The Jumpstart Our Business Startups (JOBS) Act was passed by Congress and signed into law by President Barack Obama to encourage funding of small businesses and startups in the US. Comprising seven titles, it was designed to relax federal regulations and allow for equity crowdfunding, making it easier for companies to access funding while giving individuals a chance to invest in private companies.
The Access to Capital for Job Creators and Crowdfunding acts make up Titles II and Titles III, which are the two key sections of the JOBS Act. Their goal is to lower the barrier for accessing financing for startups. Title II spawned Rule 506(c) of Regulation D, a securities exemption that lets companies publicly advertise investment offerings, which are then open to investment from high net-worth individuals—also known as accredited investors. Meanwhile, Title III of the JOBS Act allows individuals with a net worth below $100,000 to buy shares in privately held companies that want to raise up to $1 million in a 12-month period.
Title IV, the Small Company Capital Formation Act, updates Regulation A as a means of lowering compliance costs to make it easier for small public offerings of securities—not exceeding $5 million in any 12-month period—to register with the Securities and Exchange Commission (SEC).

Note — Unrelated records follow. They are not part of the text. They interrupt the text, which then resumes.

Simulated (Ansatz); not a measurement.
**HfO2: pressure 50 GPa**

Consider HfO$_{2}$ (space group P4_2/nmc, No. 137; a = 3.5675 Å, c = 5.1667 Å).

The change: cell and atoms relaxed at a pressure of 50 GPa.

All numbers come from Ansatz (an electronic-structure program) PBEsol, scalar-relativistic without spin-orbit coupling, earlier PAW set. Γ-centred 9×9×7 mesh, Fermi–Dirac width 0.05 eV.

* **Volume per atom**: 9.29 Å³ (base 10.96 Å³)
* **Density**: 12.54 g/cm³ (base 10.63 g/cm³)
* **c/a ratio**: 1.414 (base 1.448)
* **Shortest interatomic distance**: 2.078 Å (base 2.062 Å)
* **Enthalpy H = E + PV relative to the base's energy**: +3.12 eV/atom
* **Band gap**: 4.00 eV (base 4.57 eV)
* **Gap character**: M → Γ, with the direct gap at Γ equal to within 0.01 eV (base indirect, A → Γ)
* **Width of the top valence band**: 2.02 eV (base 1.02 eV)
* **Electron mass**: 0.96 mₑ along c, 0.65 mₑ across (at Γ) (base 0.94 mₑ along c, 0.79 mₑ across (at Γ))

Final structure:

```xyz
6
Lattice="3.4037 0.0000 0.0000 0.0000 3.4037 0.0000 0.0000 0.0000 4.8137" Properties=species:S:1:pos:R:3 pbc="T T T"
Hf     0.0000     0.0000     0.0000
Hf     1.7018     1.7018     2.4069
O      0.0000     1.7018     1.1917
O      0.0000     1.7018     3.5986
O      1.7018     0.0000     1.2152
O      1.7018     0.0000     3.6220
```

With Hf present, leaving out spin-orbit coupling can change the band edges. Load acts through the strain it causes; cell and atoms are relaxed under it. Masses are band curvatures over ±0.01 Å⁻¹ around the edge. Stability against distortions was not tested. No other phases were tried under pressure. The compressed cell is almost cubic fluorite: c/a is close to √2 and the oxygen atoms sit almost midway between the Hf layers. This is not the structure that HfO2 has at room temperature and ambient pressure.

As for Title I of the JOBS Act, this is also known as the Reopening American Capital Markets to Emerging Growth Companies Act, while Titles V to VI cover registration and deregistration requirements pertaining to the Securities Exchange Act of 1934. Title VII is also called the Outreach on Changes to the Law or Commission.
Companies conducting an equity crowdfunding offering are required to file Form C (Crowdfunding) with the SEC as well as disclose certain information to investors. This information includes the price of the securities; the target offering amount; the company’s financial status; financial statements; information on officers, directors and various owners; as well as an annual report.